1. Fox News Discussion on 'The Golden Compass'
Comment #85982 by mikehicks55 on November 7, 2007 at 4:56 pm
This kind of thing makes me realise how balanced our reporting is here in the UK. The level of pro-church bias from the Fox guy was unbelievable.
The Beeb may have had their "Heaven & Earth" shows (now cancelled) and "Songs of Praise", but their mainstream news would never be able to get away with such an interview.
The hypocrisy of the priest and interviewer was pretty typical. I especially liked the "Its teaching Atheism to 11 year olds" line.
As a born and bred Catholic, I can vouch for the effectiveness of 16 years of church and school indoctrination; I believed it so much that at one point a career in the priesthood seemed an attractive option. It was only when I stopped going to a Catholic school that I started thinking that things weren't as straightforward as I'd been taught.
In regards to the film, I always regarded the first book as the set up to the second and third acts, and it's not until the final part that the real god/church bashing gets underway.
If they think "The Golden Compass" is trouble, I wonder what god's earthly lobbyists will make of "The Amber Spyglass"?
I also found it odd that Nicole Kidman doesn't see the books as having an anti-Catholic bias; it's not exactly a subtle subtext, is it?
Anyhow, loved the books, loved the plays and hope the films at least get people thinking about the nature of their existence a little more.
2. Bible Belter
Comment #68216 by mikehicks55 on September 6, 2007 at 11:32 am
Interesting that Dawkins & Hitchens hadn't met before....a great meeting of minds that first meeting must have been...
Have to say that having read The God Delusion, Letter to A Christian Nation, and God is Not Great in the last few months, I actually enjoyed Hitchens work the most.
I found his literary style engaging, his arguments sound and his observations both compelling and amusing. His experience of religious opression and intolerance around the globe gave the book an additional dimension over and above TGD.
I'd sum the three books up as follows:
The God Delusion - a scientific guide to atheism
God is not Great - a literary guide to atheism
Letter to a Christian Nation - the Janet & John guide to atheism (accepting that it's intended audience requires it to be a serious "dumbing down"!)
3. The New Atheists loathe religion far too much to plausibly challenge it
Comment #38170 by mikehicks55 on May 7, 2007 at 7:02 am
Ms Bunting seems to believe that Atheists shouldn't be as passionate about their "disbelief" as the religious are about their faiths.
As a former Catholic, I have lost count of the number of times I have been seen ripe for conversion to another denomination, or now, back to Catholicism. I have friends at the moment, members of an evangelical group, who have taken me to their functions and attempted to brainwash me into the "happy clappy Jesus" mentality.
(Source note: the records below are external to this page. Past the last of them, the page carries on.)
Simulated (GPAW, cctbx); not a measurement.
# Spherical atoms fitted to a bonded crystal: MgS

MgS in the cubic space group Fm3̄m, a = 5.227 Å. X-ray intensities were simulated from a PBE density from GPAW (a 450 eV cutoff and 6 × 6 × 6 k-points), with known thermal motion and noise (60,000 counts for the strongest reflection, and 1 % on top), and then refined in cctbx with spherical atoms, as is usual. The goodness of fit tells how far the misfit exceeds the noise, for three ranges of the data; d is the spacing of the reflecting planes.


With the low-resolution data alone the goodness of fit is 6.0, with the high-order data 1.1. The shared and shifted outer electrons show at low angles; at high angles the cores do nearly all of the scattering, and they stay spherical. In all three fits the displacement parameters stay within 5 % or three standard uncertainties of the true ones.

Atheists, by comparison, tend to have a live and let live attitude. I occassionally point out to religious friends apparent follies in their beliefs, but usually only as a rebuttal if I'm asked why I don't believe in God.
I can't believe that free thinkers will ever be as confrontational as many fundamental Christian groups; when was the last time atheists went door to door, or stopped anyone in a busy shopping centre in an attempt to convert any one to their way of thinking?
And as has been said many times, when did anyone carry out an act of terrorism in the name of atheism?
Whilst the "herding cats" metaphor is still as applicable as ever, if nothing else, the recent "publishing pheneomenon" has allowed more people to feel they can stand up and say "I am a cat!"